Ben Goldfarb, a longtime fisherman and paddler, became a beaver believer, as he calls it, after a scientist at an otherwise boring conference showed him that beavers were the architects of all his favorite habitats, from Oregon’s salmon streams to dry southwestern creeks. Goldfarb then spent years crossing the country, exploring beaver habitats to look at the ways the animals sculpted the American landscape, how their extirpation by way of the fur trade drastically changed waterways, and how bringing them back could save water and slow climate change. I can’t explain it better than he does in Eager: “Trying to mitigate floods or improve water quality? There’s a beaver for that. Hoping to capture more water for agriculture in the face of climate change? Add a beaver. Concerned about sedimentation, salmon runs, wildfire? Take two families of beaver and check back in a year.”
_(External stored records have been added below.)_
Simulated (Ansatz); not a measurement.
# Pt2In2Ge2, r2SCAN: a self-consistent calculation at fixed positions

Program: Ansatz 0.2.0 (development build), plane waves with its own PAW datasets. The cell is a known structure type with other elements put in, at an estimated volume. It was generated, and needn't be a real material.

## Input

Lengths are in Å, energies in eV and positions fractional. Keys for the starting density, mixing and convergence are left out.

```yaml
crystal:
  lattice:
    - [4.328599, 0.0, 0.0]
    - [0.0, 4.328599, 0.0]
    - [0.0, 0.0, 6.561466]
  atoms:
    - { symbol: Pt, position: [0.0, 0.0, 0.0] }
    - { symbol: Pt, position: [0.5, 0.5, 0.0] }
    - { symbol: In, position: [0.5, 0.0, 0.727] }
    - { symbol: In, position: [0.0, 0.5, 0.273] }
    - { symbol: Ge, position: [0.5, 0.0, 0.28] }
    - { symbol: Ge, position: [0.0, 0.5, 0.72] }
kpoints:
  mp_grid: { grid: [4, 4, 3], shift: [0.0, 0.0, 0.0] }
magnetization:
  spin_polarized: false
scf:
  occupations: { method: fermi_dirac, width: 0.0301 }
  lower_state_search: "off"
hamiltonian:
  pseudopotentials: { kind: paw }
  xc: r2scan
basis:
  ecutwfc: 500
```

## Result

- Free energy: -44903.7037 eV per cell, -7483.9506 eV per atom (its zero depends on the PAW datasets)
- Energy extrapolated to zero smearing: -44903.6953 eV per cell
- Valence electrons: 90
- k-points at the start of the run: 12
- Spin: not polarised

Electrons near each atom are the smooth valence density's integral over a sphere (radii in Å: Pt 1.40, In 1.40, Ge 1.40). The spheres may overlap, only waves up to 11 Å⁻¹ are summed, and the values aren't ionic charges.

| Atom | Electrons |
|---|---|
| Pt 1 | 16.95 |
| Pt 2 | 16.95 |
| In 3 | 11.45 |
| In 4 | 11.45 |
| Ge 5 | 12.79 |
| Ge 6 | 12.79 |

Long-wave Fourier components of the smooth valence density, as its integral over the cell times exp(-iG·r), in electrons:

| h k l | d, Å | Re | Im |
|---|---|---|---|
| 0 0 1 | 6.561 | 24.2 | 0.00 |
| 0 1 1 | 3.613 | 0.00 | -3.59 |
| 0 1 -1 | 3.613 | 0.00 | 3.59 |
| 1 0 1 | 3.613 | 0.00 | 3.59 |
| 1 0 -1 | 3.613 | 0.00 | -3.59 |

‘Welcome to Paradise, Now Go to Hell’ by Chas Smith

(Courtesy It Books)

If you liked surf writer Chas Smith’s acerbic voice in his new book, Cocaine and Surfing, pick up his first book, Welcome to Paradise, Now Go to Hell, which is even trashier and more raucous. It’s a gossipy, skewering look at life on the North Shore of Oahu, and, as Smith says in Cocaine, he wrote it in part to try to burn his bridges with the surf industry. Smith spares no one, including himself, in his relay of the violence, partying, and cronyism of the surfing world, which makes for gleeful, raw reading about a slice of sports that’s often sterilized and idealized.

‘A Thirsty Land’ by Seamus McGraw

(Courtesy University of Texas Pre)

It’s hard to write about the slow creep of environmental crises like drought without resorting to shock tactics or getting lost in the weeds. In A Thirsty Land, Seamus McGraw’s look at the state and future of the water in Texas, he draws out the conflicts in compelling ways by drilling into the plight of individual water users. Even if you feel no connection to Texas, these stories are relevant to every part of the country.

‘Campfire Stories’ Edited by Dave and Ilyssa Kyu

(Courtesy Mountaineers Books)

If you want a chunk of quick reads, Dave and Ilyssa Kyu have compiled writings by diverse voices about six different national parks that are perfect for telling out loud. The snack-sized readings in Campfire Stories include Terry Tempest Williams’ musings about Zion, Isabella Bird’s letters to her sister after becoming the first woman to climb Colorado’s Longs Peak, and Wabanaki poems about Acadia. It’s a great summer skimmer.

‘Outline by Rachel Cusk

(Courtesy Picador)

Rachel Cusk’s most recent book, Kudos, the third in her trilogy about the travels of a writer named Faye, just came out to rave reviews. But the first book in the series, Outline, in which Faye goes to Greece for a writing retreat, is the gold standard of smart summer reading. Cusk nails the fuzzy, disconnected feeling that comes from exploring a new place with new people you don’t quite understand.